Vendor product photo.

Vendor product photo.

The bag body is made of polyether-based TPU (thermoplastic polyurethane) and is equipped with little nubbins on the inside that help comprise the internal “washboard”. Throw in a few items of clothing, some water, and a cleaning agent, roll it up and clip it shut, and give the bag a massage. Apparently you can accomplish a “good-enough-for-government-work” wash in about 20-40 seconds, or you can work the bag over for 3-5 minutes to achieve washing-machine quality results. Then drain and rinse clothing with fresh water in The Scrubba or with a source of running water. If your wear is really stained, leave it soaking for 2-3 hours.

Scrubba in use

Vendor product photo.

You manage the drying of your clothing yourself but if you buy the full kit, your wash bag will come with a travel clothesline and a special towel.

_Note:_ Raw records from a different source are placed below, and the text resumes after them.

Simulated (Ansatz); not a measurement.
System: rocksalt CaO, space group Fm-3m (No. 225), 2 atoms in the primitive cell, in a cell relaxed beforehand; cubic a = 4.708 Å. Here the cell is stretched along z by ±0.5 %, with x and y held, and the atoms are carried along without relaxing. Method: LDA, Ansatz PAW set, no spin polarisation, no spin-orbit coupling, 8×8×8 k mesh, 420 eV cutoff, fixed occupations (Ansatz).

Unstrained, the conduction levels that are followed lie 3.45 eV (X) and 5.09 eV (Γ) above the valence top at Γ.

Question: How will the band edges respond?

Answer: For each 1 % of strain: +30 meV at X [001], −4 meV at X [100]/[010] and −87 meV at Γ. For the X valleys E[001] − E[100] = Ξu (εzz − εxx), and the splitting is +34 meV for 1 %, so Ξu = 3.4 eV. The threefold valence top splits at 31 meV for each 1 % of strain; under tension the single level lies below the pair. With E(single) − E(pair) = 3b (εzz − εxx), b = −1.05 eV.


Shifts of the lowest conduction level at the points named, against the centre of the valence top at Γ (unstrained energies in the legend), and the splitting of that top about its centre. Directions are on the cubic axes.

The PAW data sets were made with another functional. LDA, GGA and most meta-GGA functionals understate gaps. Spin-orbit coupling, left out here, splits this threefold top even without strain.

The situations suitable for such a product are endless – out with baby, backcountry exploration, field work, military exercises, Peace Corps service, any trips, business or otherwise, where you need or would prefer to pack light, or hey, life in general – it can serve as a permanent companion if you’re a clutz, er…we mean, if you’re accident prone. Again, you can fit it in a pocket and each bag can last up to hundreds of washes! That’s only about a bag a year for you, Grace! Just think how many quarters you’ve spent and washing machines you’ve destroyed already, Humpty Dumpty!